Smart Farming technologies critical to agriculture’s future

“Smart farming” and “agri-tech” are more than just buzz words. Each refers to something of vital importance to the future of New Zealand’s food and fibre production – a fast-developing wave of digital technologies that can, if managed properly, revolutionise agricultural systems and practices with huge gains in productivity and sustainability.

New Zealand farmers already have a long and proud history of inventing and adopting (or adapting) new technologies – electric fencing, rotary milking sheds, precision irrigation systems and higher-yielding pasture grass varieties are examples – to drive up productivity and profitability for the benefit of our whole economy.

Productivity

Through the final 15 years of the 20th century, agriculture’s annual productivity grew an extraordinary 5.6% per annum. But productivity has slowed drastically since – and that slowdown is severely undermining today’s ambitions for higher growth in export earnings, and for faster progress on environmental and social sustainability across New Zealand.

Digital technologies and a broad-based transition to “smart farming” are now widely recognised as imperative for agriculture to regain its productivity growth mojo, and remain a critical driver of national prosperity and sustainability.

New digital technologies are important in every sector of our economy – and surely, that’s even more the case in the internationally-competitive sector which is New Zealand’s biggest export earner.

Connected systems

The smart farming/agri-tech wave is one of connected digital systems – sensors, robotics, RFID for livestock biometrics, artificial intelligence and much more – that enable farmers to automate and deliver precision in every aspect of production and of land management beyond today’s capabilities. It all means continuous data collection, analysis being embedded in every farm decision and practice, and information sharing throughout the farm-to-consumer market value chain.

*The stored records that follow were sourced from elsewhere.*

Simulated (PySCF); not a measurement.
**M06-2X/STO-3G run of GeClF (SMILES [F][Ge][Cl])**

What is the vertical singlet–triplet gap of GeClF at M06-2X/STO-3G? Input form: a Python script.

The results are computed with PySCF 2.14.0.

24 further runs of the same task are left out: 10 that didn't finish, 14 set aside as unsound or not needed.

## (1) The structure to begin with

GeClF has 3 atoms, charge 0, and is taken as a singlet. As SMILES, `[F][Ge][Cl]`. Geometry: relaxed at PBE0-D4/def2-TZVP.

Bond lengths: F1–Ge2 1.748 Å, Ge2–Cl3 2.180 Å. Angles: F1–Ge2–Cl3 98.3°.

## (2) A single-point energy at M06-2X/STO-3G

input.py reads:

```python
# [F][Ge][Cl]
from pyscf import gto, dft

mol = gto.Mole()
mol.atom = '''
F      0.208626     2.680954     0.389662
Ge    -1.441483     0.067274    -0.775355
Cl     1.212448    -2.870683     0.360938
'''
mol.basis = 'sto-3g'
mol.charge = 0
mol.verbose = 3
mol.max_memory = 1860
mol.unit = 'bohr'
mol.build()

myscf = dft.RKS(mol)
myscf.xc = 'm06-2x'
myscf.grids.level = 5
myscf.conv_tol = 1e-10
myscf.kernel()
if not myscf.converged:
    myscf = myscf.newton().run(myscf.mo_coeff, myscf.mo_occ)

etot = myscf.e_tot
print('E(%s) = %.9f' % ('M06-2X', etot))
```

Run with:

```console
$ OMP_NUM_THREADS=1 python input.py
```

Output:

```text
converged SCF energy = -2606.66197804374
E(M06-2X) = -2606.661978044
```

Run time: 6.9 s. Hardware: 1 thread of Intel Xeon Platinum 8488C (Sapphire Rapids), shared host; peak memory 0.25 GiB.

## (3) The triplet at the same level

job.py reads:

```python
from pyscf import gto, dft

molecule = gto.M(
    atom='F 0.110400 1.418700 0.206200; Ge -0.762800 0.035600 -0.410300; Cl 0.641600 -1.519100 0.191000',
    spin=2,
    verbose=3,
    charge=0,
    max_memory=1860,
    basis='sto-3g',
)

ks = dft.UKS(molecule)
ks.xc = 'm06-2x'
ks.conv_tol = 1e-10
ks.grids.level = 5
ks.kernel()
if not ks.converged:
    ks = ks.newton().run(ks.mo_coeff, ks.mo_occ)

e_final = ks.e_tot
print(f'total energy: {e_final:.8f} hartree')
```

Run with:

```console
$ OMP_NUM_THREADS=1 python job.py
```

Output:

There are huge roles here for GS1 technologies and standards that enable unique identification of places, animals, equipment and everything else on-farm and in supply chains from farm to market, along with great efficiency and convenience in data capture, analysis and sharing.

Interoperable

As agriculture’s transition broadens and deepens, having the right digital tools available and deployed will be essential. The more interoperable and multi-purpose technologies are, the more productive they can be at least cost. GS1 technologies and standards are global and designed to work across every platform.

Farmer surveys by the Agritech NZ industry group show understandable hesitancy among many: They favour tried and trusted tools, struggle with new technology costs and need transitional support. Digital technologies aren’t valuable in the hands of farmers unless they lead to better practices and outcomes.  GS1 has 50 years’ experience in practical support for business operators in many sectors with technology solutions that are absolutely fit for purpose, easily usable and deliver tangible results.

As New Zealand agriculture goes further into the huge technology-based transition now needed, GS1 offers key building blocks for success – technologies and standards that will be foundational to farming productivity growth, to supply chain efficiency, to product traceability, to brand building and much more.  GS1 is also much more than a great buzz word!